TWO MINUTES WITH | Guillaume Lavollée, Domaine Génot-Boulanger

Domaine Génot-Boulanger was established by a husband-and-wife team in Meursault in 1974. Today, it is still run by a husband and wife, in the form of fourth-generation Aude and her husband Guillaume, who took over the running of the estate in 2008. The couple own 22 hectares of prime vineyard across Burgundy, which they have converted to organic farming. Guillaume recently visited the London Club to host a tasting for Members, so we sat down with him beforehand for our quickfire Q&A…

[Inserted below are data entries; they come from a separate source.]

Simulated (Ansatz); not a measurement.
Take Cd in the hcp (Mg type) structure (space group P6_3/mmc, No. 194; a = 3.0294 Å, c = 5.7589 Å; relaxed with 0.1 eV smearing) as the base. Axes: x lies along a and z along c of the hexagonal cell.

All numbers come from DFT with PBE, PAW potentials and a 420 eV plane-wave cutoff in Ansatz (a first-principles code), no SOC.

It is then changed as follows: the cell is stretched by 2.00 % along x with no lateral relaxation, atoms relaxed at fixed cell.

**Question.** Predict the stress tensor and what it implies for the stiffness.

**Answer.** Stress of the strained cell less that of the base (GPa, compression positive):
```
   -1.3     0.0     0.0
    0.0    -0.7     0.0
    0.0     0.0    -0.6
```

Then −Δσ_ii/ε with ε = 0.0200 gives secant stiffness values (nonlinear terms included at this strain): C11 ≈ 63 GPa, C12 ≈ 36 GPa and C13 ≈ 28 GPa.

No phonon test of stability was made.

What is your ‘last supper’ wine?
It would have to be from 1982, my birth year. Ever since I entered the wine world, I've felt a special resonance in tasting and sharing wines from the year I was born. They carry something personal that no other bottle can replicate. I would choose a 1982 Barolo from Bartolo Mascarello. A magnum, because I intend to live a long life, and the format demands patience, just as the wine does. I've actually had the privilege of drinking this wine before, in the US in 2018, with American sommeliers who shared my birth year. There was something extraordinary about that moment: a Burgundian, a Barolo, and a room full of people united by a single vintage. For my last supper, I'd want exactly that feeling again, but with the people who knew me before wine did.

Where is your dream vineyard?
I don't think in terms of regions, I think in terms of places. My dream vineyard would definitely be a clos, enclosed by ancient stone walls, wrapped around a château, where the boundary between park, garden and vineyard doesn't exist. A place where the aesthetic and the functional are completely integrated, where beauty and terroir are inseparable. My passion for heritage and historic architecture always pulls me in this direction. As for the soil, it would have to be limestone. My palate, my instincts, my identity, everything leads me back to limestone. I'm a child of the Yonne, after all – the calcaire is in my bones.

Who is your wine hero?
I meet heroes every day in this profession. It’s a demanding job, at the mercy of the climate, of irregular harvests, of an open-air atelier that never quite behaves as you'd like it to. But if I had to single out one person who has pushed me forward, perhaps without even realising it, it would be Stéphane Tissot in the Jura. His generosity in sharing his experiences taught me something fundamental: there are no small terroirs, only different ones. 

I like people who share their knowledge, their experiences, and he was so open with me. He owns around 50 hectares, has 30-odd employees, makes around 50 different cuvées, and does a lot of experimentation with different ageing vessels, different grape varieties, with organics and biodynamics. That insight changed the way I approach Génot-Boulanger. It made me realise that there’s always some someone bigger than you that has a more difficult task. We work across 30 appellations, and it gave me the confidence to experiment, to explore – stem inclusion, low sulphur, ageing in ceramics – and the confidence to make mistakes. I carry that lesson with me every day.

What’s the next big thing in wine?  
I believe the next revolution in our world will be technological. We are already running trials with autonomous tracked vehicles in our vineyards, and I am convinced that robotics and AI will take us further than we can currently imagine in understanding the health of the vine, mastering the vintage, and revealing what terroir is truly capable of. Crucially, this will also ease the physical burden on the men and women who do this work every day – but without removing the human essence of what we do. I find the prospect fascinating and, I admit, slightly daunting. But it is coming, and those who engage with it seriously will be better placed to make wines that are truer to their origins.

What’s your favourite wine memory? 
The first always resonate the most. When I arrived at the domaine in 2008, my right-hand man, Nicolas Ludwig, who unlike me had formal wine training, wanted to show me something I had never tasted. One evening, he organised a dinner where every wine was served blind. The last white stopped me in my tracks. It had a depth, a length, a dimension I had never encountered before. It was a Chevalier-Montrachet 2006 from Domaine Niellon, a young wine, probably far from its peak. But the greatest terroirs reveal themselves even in youth, especially when the conditions are right: good company, the right dish, the right moment. That alchemy is unforgettable. Since then I have tasted older, rarer, more expensive wines. But that Chevalier-Montrachet remains the wine that first showed me what a truly great terroir can do. And that never leaves you.